LTE: A Response to “Sixteen Minutes at Stokes”

If you were near the quad in front of Stokes around 6:00 p.m. on April 1, you probably saw about 20 people lying on their backs in the snow. “Idiots,” you probably thought. “It is 20 degrees outside. Snow is actively falling on their faces.”

Here’s what you probably didn’t think about: we, the idiots in question, had to submit our act of masochism to the University for pre-approval at least 48 hours in advance. Did you get that? We had to ask the University for permission to lie on our backs in the snow for 16 minutes, shivering and picturing that scene in The Hateful Eight where Samuel L. Jackson makes the guy walk through the snow naked. Some of us were contemplating the pain of activists who had come before us, while some of us, and I won’t name names, were silently calculating our odds of catching pneumonia.

We didn’t do this on a whim. We did this to commemorate the shooting of Laquan McDonald, a black man shot 16 times by police, on the anniversary of Martin Luther King’s assassination. We were exercising our right to peaceable assembly as defended in the Constitution. And it makes me livid that in agreeing to attend Boston College, I have signed over my right to speak my mind in the company of like-minded individuals without having to fill out a form first.

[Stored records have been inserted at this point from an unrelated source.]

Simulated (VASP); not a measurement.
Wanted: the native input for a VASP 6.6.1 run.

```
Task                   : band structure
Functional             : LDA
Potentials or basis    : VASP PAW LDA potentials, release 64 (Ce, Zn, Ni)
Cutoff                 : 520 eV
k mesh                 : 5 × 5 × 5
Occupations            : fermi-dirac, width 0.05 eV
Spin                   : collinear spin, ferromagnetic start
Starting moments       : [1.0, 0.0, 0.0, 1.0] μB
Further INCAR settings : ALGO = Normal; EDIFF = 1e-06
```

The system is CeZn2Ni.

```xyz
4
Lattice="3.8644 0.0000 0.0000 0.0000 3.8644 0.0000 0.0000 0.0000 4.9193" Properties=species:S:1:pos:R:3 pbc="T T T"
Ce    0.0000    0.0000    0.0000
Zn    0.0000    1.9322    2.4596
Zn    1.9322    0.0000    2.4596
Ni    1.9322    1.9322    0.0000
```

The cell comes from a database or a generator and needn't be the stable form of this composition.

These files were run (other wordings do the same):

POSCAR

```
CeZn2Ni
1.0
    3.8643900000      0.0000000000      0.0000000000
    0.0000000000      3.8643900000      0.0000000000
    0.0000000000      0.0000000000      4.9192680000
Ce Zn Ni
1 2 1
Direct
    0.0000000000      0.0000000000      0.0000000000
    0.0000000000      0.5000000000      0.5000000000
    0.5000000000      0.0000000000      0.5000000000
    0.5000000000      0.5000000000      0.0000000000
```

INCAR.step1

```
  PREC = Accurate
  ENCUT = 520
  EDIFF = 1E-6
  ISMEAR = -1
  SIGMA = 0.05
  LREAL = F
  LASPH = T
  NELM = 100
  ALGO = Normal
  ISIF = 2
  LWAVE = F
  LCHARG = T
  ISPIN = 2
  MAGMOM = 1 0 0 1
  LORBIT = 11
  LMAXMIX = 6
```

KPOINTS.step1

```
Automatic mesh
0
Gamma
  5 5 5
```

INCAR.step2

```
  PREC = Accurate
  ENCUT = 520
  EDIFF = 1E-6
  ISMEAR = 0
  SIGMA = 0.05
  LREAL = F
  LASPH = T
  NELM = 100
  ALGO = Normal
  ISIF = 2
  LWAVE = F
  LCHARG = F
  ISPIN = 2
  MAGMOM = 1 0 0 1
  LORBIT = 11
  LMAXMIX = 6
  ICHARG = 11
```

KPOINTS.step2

Let me get this straight. If I go lie on my back in the snow by myself, I just look like a jackass. But if 20 other people come and lie on their backs at the same time, suddenly it’s a federal issue?

As a citizen of these United States, I have the God-given right to look like a jackass in public whenever, and with whomever I choose. If I want to stand on my head in the Quad and scream about how Oompa-Loompas did 9-11, I should be able to do that. If 15 other people want to join in, they should be able to, and someone should definitely get the whole thing on video.

If this were a flash mob, if we decided to lie in the snow for the Vine, no one would care. But if we do it because we’re passionate about a civil rights issue, because we care about social justice … suddenly it’s against University policy?

Look, I don’t think I’m asking for the world here. I just want to be able to lie face-up on my back in a snowy field without someone waving a form in my face. Under the current system, I have to talk to an administrator even if what I am commenting on is the administration itself. The administration is making a conscious decision to value its clean-cut Catholic image above the voices of its student body.

I just want to lie on my back in the Quad without talking to an administrator first. Can I live?